This section is from the book "Interior Decoration: Its Principles And Practice", by Frank Alvah Parsons. Also available from Amazon: Interior Decoration: Its Principles and Practice.
AT no place in the development of the English people is the democratic idea for which the Magna Charta stood more clearly demonstrated than in the furniture and furnishing ideas of the period known as the Georgian. The Queen Anne style lasted through the reign of George I and nearly through that of George II. At this time the Louis XV period was at its best in France. A more or less close intimacy between France and England had brought many English people of the upper classes into contact with the French salon. The gorgeous period of Louis XIV had been admired and copied in a limited way by some of the English cabinet makers, and many of them had studied at close range both the Louis XIV and Louis XV styles.
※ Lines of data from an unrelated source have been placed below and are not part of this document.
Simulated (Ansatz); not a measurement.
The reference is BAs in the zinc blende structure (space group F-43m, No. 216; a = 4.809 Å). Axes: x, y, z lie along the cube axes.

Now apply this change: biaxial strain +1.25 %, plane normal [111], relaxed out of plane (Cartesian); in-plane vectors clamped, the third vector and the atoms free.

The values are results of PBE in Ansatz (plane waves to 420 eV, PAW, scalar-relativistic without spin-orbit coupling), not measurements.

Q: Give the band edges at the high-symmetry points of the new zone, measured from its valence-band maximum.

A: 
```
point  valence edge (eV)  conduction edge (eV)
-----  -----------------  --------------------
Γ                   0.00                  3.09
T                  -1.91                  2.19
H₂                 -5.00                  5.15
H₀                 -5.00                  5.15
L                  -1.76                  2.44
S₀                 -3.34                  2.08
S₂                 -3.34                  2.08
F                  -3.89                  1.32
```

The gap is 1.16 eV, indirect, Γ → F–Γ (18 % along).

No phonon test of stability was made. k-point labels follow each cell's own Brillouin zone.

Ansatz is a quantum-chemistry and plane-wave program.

The domestic tendencies of the court of Queen Anne had established a prototype in England of the French salon. It was the custom of court ladies and others to meet together for embroidery and conversation, though their topics were, perhaps, less weighty or witty than those discussed in the French salon. The democratic sentiment in religion and in social practice had so permeated the core of English life that an exodus to Holland and to the united colonies had been going on for over a century.
Liberty of thought in this country and in England had a wonderful effect upon the demands, and therefore upon the creations, in the applied art field of the English people. As men began to think for themselves they began to do for themselves. They were no longer willing to allow the royal will to decide the shape of a chair or how many a man should have and how he should use them after he owned them. Each man conceived, by an apparently simultaneous impulse, the idea that the house was the expression of the individual who lived in it and that each person had not only the right to a special design, but was in duty bound to attempt to have something made which expressed his peculiar idea of what that object should be.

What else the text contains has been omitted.